Truth and Lies in Moscow

Vladimir Putin has just given himself the legal authority to invade Ukraine. A decree he signed yesterday, which acknowledges Donetsk and Lugansk to be independent states, says that Russian military forces will enter both regions at their request to maintain peace. Since separatist rebels control less than half the territory that he’s now recognising as autonomous, the role of Russian peacekeepers is likely to become very bloody, very quickly, as and when they start work.

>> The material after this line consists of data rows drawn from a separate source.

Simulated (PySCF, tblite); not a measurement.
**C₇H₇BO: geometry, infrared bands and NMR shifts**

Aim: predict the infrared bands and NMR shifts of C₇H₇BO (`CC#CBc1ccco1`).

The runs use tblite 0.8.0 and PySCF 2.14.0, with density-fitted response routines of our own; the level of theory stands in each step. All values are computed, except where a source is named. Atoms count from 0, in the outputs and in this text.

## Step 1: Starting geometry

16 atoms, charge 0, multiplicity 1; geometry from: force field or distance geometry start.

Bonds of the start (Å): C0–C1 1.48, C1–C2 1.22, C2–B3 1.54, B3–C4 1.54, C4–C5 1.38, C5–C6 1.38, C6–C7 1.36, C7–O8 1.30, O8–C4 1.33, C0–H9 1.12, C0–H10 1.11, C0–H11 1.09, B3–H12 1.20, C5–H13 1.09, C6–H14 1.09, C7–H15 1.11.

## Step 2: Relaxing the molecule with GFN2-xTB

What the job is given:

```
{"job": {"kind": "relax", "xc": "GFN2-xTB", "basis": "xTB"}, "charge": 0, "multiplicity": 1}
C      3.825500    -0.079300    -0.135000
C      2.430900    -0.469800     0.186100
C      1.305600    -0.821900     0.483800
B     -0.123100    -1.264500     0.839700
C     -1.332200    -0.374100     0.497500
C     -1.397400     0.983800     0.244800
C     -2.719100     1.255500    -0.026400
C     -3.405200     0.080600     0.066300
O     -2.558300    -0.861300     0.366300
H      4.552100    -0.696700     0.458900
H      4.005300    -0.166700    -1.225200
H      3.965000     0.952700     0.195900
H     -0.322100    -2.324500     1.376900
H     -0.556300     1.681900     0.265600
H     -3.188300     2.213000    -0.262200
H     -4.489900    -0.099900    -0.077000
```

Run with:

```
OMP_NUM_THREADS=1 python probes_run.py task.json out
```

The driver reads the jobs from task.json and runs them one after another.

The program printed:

Until a few days ago, I was almost confident that Russia wouldn’t invade. When a draft resolution urging recognition of the regions was tabled (by Communist MPs) in the Duma on 19 January, Putin had kept the initiative at arm’s length. His press secretary Dmitry Peskov said a couple of days after that initial vote that ‘when the situation is so tense and so sensitive, it’s very important to avoid any steps that could provoke an increase in this tension’. I read that as a sign that Putin wanted to look relatively moderate, in Russian eyes at least.

Now that he’s decisively taken the most provocative step possible, it’s impossible to say what comes next. I suspect Putin thinks he knows. I suspect he imagines himself to be blindsiding his adversaries in a game of geopolitical poker. But whatever his negotiating strategy might be (and Russian roulette’s a better analogy than poker), I don’t trust his judgment for a moment.